Tapestry has been a fixture on WBHM for nearly seven years. We've talked to hundreds of musicians, artists, poets, novelists, actors and more. Today, we reach into the archives, dust off some of those interviews and bringing you the best.
For the better part of two decades, Sam Bush and the New Grass Revival turned traditional bluegrass music on its ear, infusing it with elements of jazz, rock, afropop and reggae. Bush is a three-time grammy winner. He's backed great singers like Emmy Lou Harris and Lyle Lovett and he worked on the Oh Brother Where Art Thou soundtrack. He's a star of the musical festival circuit, from Telluride, Colorado to Merlefest in North Carolina, where he regularly pushes the musical envelope. There was no way I could pass up the chance to talk to him!

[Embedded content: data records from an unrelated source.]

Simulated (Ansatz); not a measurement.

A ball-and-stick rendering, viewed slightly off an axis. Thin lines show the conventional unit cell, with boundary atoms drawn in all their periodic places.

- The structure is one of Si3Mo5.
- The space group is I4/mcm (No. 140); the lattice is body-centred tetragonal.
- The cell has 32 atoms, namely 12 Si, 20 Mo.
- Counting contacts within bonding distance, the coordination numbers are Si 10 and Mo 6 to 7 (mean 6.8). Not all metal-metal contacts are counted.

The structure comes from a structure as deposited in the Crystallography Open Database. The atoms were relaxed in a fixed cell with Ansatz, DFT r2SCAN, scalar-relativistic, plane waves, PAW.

Sam Bush hosts the International Bluegrass Music Awards later this month in Nashville.
Wallace Rayfield. You may not recognize the name, but you most surely know his work. Rayfield was an early 20th century black architect credited with designing many notable buildings around town and across the country. Rayfield's work was largely forgotten until Bessemer resident Allen Durough made a chance discovery several years ago. Durough shares that story and Mr. Rayfield's legacy with WBHM's Tanya Ott.
I'm Greg Bass and this is Tapestry. This show is about music and literature and art and culture...and somehow we manage to sandwich in a lot of conversation about food. Like a story former Tapestry producer Bradley George put together on a local cafe. Every Tuesday, musicians and spoken word artists come together for an open mic night at The Coffee Shoppe in Five Points West, in the Ensley neighborhood. It's organized by spoken word artist Kuumba Nia Omari and the event has become a meeting place for African American artists.
Polly King, Mimi Latwon, and Kuumba Nia Omari are part of the open mic night, every Tuesday at The Coffee Shoppe in Five Points West. WBHM's Bradley George produced our audio postcard.
Thanksgiving is still two-and-a-half months away, but that doesn't stop us from putting a holiday-themed story on the menu for this "Best of Tapestry". Every family has a signature Thanksgiving dish. Here, commentator, former WBHM intern and all-around funny lady Francesca Rosko reflects on the year her family's dish went haywire...
Dale Short also spends a fair amount of time thinking about food. For a segment he calls Ordinary Zen - he served up "The Zen of Cappuccino."
For 40 years, the Muscle Shoals Sound Studio in northwest Alabama churned out records. And these weren't just ordinary LP's and 45's -- they were albums that changed the course of American music. In 2003, the studio recorded its last session. Reporter Rosemary Pennington couldn't help but feel a little blue over the loss of a certain musical sensibility.
NASCAR fans are gearing up for the Sprint Cup Series at the Talladega Superspeedway, October 23. The timing is great, so close to Halloween. But Talladega doesn't need the holiday to generate intrigue. In fact, some say the track is cursed. WBHM's Andrew Yeager visited Talladega last fall to get to the bottom of the mystery.
Birmingham cellist Craig Hultgren plays with the Alabama Symphony Orchestra, but he's also considered one of the best experimental cellists in the country. What's an experimental cellist? Composer Brian Moon wrote a work titled "un_Learn" - a piece cello and tape. Hultgren stopped by our studios to talk about his instrument.
He's been in more than 50 movies and television shows, including his most famous stint as Mr. Spock on Star Trek. But when Leonard Nimoy visited Birmingham two years ago it was to talk about his other passion -- photography. His The Full Body Project is a series of works examining the concepts of female beauty through full-figured women. Nimoy spoke with WBHM Michael Krall...
A couple of weeks back we bid farewell to Tapestry producer and All Things Considered host Bradley George. With his departure, Tapestry is going on sabbatical for a while. After nearly seven years, we're taking a hiatus to give us some time to reflect on what Tapestry should sound like for the next seven years. It's been a privilege to visit you as the host of the show and to work closely with and learn from the talented journalists here at WBHM. It's been enlightening to hear from the many writers, musicians, film makers and artists we've featured along the way. So, this isn't goodbye, it's just so long for a while. I'm Greg Bass. Thanks for listening!